1. Look at the source data in Excel
2. Start EG
3. Name the process flow Island Reviews
4. Add a note to the project to indicate the details on the source file
5. Import the location sheet (call the dataset islands)
6. Make a new dataset called cntLocation this will have the island chains that have more than 3 islands
a. Add the location variable
b. Add the location variable again
c. Set the second variable to summarize with the count
d. Run the query
e. Modify the query so that the filter on the summarized data is set to require more than 3 islands in the chain.
7. Import the rating sheet which in Excel is called Sheet3 (call the dataset rating)

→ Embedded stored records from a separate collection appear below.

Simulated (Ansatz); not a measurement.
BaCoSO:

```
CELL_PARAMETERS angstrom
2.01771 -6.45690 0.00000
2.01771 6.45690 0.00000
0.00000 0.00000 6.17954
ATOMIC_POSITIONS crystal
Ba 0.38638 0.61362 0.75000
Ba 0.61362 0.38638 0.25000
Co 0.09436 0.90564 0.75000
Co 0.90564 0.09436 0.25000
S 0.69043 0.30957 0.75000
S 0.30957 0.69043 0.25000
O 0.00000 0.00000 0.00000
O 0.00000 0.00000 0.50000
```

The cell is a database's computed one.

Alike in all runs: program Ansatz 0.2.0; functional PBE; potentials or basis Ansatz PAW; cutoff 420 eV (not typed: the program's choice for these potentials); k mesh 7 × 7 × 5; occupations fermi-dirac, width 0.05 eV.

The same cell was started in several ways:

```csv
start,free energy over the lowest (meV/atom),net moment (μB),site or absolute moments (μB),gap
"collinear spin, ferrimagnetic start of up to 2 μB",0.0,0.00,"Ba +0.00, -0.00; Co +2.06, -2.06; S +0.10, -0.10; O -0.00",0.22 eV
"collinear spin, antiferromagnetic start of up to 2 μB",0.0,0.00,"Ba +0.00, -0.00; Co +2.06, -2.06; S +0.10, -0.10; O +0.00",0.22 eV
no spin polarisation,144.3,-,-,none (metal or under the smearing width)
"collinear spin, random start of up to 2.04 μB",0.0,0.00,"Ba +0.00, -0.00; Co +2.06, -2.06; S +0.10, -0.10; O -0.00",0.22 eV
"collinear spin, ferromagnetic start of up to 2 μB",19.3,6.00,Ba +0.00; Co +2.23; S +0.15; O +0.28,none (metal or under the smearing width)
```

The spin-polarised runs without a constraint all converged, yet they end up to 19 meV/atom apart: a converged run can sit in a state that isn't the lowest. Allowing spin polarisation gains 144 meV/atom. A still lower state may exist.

8. Notice what variable has the island name in the islands dataset and rating dataset
9. Make a dataset called rating2 based on rating that changes the spelling of St. Maarten to be St. Maarten/St. Martin the tweaked island name variable should be called island
10. Add the island chain location to the rating2 file (call the dataset ratingChain). Only keep the ratings if you know the island chain.
a. The resulting dataset should rename the island chain variable as chain
11. Use and except clause in SQL to who is in the rating2 but not in the ratingsChain file. The resulting dataset should be called extraRating2
12. Take the SQL from step 10 and tweak it to run off of islands and to use the left aligned version of the island names. Have it produce a dataset called matched.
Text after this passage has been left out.